Brian Shaw reveals why Thor's livestream deadlift record shouldn't count

by Andy Williams


Fellow strongman Brian Shaw has weighed in with his thoughts on why Game of Thrones’ Hafthor ‘The Mountain’ Bjornsson’s 501 kg deadlift world record attempt on May 2 would “open Pandora's box” in the realm of strength sports. 

As Hafthor Bjornsson gears up to take Eddie Hall’s 500 kg deadlift world record, many are wondering whether or not the attempt should count as an official world record, given the contrast in circumstances.

Essentially, the Icelandic strongman will attempt to lift 501 kg on his own conventional barbell, with his own calibrated plates in the familiar setting of his own gym. And aside from that, the 31-year-old will be able to dictate the amount of rest he gets between his warm-up lifts — a key factor in mitigating the cumulative fatigue that can build.

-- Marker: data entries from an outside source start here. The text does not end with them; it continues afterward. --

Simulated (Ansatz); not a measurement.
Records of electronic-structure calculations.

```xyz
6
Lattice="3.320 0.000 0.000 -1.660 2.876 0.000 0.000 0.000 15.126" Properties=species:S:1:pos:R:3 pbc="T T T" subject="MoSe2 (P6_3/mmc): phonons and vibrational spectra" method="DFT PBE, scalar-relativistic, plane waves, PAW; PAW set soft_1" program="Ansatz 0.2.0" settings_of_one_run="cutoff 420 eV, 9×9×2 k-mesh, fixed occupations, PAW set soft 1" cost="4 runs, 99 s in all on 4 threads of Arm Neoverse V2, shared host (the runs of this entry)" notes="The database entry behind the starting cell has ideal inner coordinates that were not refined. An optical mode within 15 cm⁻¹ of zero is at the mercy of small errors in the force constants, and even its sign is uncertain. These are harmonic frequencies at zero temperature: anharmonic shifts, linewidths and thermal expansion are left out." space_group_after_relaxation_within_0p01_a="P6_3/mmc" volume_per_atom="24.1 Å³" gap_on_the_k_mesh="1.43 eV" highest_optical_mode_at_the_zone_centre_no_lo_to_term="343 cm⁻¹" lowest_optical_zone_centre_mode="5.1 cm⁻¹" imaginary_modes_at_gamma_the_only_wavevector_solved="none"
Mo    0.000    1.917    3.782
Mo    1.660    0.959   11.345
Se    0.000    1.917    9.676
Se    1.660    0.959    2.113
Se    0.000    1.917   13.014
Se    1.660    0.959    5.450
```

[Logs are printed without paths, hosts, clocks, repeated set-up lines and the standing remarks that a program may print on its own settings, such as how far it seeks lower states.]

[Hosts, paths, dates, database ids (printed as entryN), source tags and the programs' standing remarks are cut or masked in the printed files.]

Hafthor Bjornsson's Instagram story.
thorbjornsson (Instagram)
A feud between both Bjornsson and Hall has been available for public consumption via the pair’s Instagram stories.


American strongman Robert Oberst edged in with his say during his April 12 YouTube video, by stating that the record should not stand officially since Bjornsson wouldn’t have to deal with the strains of competition — something which Eddie had to deal with when pulling 500 kg.

Fellow American Brian Shaw has also expressed his thoughts on the matter, irrespective of the current social media frenzy between The Beast and The Mountain.

Shaw, a four-time World’s Strongest Man and widely regarded as the most well-rounded strongman of all-time, compared Hafthor’s deadlift world record attempt to “opening Pandora’s box” and implied that a slew of people may follow in claiming that they have world records in the aftermath.

“We can’t allow world records to start happening in people’s gyms,” Shaw stated before going on to say that he doesn’t understand where the sport will go from here, if world records no longer need to be beaten in a competitive environment.



Prior to the current global health situation, Hafthor was looking to peak in time for a competition and pull the weight under normal circumstances, but of course, current events have skewed that and an alternate course of action has been taken to accommodate.

However, Shaw believes that should Bjornsson pull 501 kg on May 2, it should be dubbed an unofficial world record until it’s repeated in an official strongman competition.

African strongman Cheick ‘Iron Biby’ Sanou recently pushed 233.5 kg in a home gym setting, which he hailed as an “unofficial all-time world record” — a feat which he failed to hit at 2018’s Europe’s Strongest Man.


Alongside The Mountain’s upcoming deadlift world record attempt, Shaw touched on Luke Stoltman’s upcoming log press world record attempt, who will also be attempting this from a home gym.

Brian stood firm in his belief that this together with Hafthor’s attempt should not stand as an official world record until repeated at a sanctioned event.